Party on down in Uckfield Town
I live in Uckfield, a town where the temptation to add an extra consonant to the street signs proves far too tempting for many a youth. It’s a place a lot of us locals complain about – or maybe I’m just friends with the pessimistic ones – but we do all love it, really. One of the many reasons is the Uckfield Carnival.
An annual event, the carnival is organised by Uckfield Bonfire Society, a non-profit organisation that ‘burns for charity’ – ah, pyromania, that classic fundraising technique. But hey, it works.
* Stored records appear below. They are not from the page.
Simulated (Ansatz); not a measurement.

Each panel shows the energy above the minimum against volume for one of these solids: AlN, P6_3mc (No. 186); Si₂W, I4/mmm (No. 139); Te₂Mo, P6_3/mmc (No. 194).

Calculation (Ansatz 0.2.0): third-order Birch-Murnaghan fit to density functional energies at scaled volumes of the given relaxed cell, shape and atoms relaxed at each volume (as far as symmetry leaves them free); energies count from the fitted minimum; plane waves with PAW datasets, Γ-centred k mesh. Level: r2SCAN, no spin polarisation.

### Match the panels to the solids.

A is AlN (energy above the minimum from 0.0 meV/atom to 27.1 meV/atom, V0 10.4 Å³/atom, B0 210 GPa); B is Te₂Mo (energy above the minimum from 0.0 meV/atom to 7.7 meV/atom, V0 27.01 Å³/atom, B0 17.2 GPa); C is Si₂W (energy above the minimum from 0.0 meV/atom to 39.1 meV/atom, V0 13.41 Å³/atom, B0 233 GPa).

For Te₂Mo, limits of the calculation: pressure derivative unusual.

My accomplice this year was the wonderful Amy, back from the dead after her encounter with geese in Buxted Park. As we waited for the carnival to arrive, we feasted on Maltesers and rainbow belts, listening to the popping of fun snaps as frenzied children threw them at the pavement. As we chatted, we absent-mindedly fiddled with the tuppences in our pockets, harvested from Brighton Pier that afternoon and already tainting our hands with the smell of copper.
As a child, the carnival was always magical. I remember standing in my pink coat, staring down the street and waiting. You always heard the music first, the drummers and brass bands. Then, in the distance: the orange glow of fire, little specks of it, drops of colour in the darkness. As the parade got closer, you could begin to make out the costumes; pirates, Tudor Queens, cowboys and pearly kings, all of them carrying flaming torches that my mum said made us smell like kippers.
In secondary school, I joined a carnival group called Spiritus as a dancer, and for the first time I got to be in the parade. We all wore hideous shiny red dresses with hooped bottoms that made us look like lampshades, and I’m pretty certain were made of a flammable fabric – can you see the issue? – but I relished the experience all the same.
The next year, our outfits were less walking soft furnishing and more children’s TV presenter, with red waistcoats and – thankfully – trousers. We’d spent months learning choreography inspired by steam trains (no, I cannot be bothered to explain why), but our leader, a lovely boy called Jake who we all adored, decided it would be more fun to copy the dancers in front of us who were doing Thriller. We were a pale imitation of them, of course, but at least we were enthusiastic. One of my favourite childhood memories is standing in the street, surrounded by flames, dancing Thriller in the rain as the road flooded around us. Amazing is an overused word, but it was simply that.
After that, most of the older dancers left to focus on their education, replaced by a gang of babbling year 7s who did more arguing than dancing. We soon stopped being invited to events and Spiritus dancers were no more. I still utterly despise those pissing year 7s for ruining the one club I ever loved.
But in 2016, Amy and I could see the flames glowing at the bottom of the high street. Soon enough, they were there in the street beside us, the flames warming our rain-cooled cheeks.
A pirate threw his fading torch to the side of the road and it landed at our feet, sparks scattering across the dark tarmac and fading from orange to black. It evoked a childish temptation in me, the urge to touch it in naïve curiosity. I resisted.
We heard the rattle of collecting buckets before their holders appeared, and we were ready with a handful of tuppences. We threw them into the buckets of a bumble bee, a Scotsman and Minnie Mouse. I admired them with a respectful envy – I was a collector in sixth form, and I miss it greatly. It doesn’t sound right, missing the opportunity to walk for miles, in fancy dress, whilst carrying a bucket of coppers, probably in the pouring rain. But it was all worth it to see a child unable to contain their excitement at the prospect of putting five pence in the pirate lady’s bucket. It was always worth it for that.
But once again, I digress from the spectacle of 2016, where the grand finale was taking place. The parade came back down the high street, torches swapped for glowing fireworks that spat sparks of red. Smoke rose up from them and spread in the darkness, people silhouetted against it as they walked away.
Although seemingly impossible to capture such an event in a lighter, I think my vibrant offering is a jolly good attempt. The colour of fire and covered in bright patterns, it seemed a fitting tribute to the evening.
We watched until the flames disappeared and the smoke cleared, and then it was time to leave. Our coats smelt of smoke and stale rain, our hands of copper and remnants of Malteser. We mocked the event on our way home, like hormonal teenagers sneering at their parents. But, as always, we admitted our love for it in the end.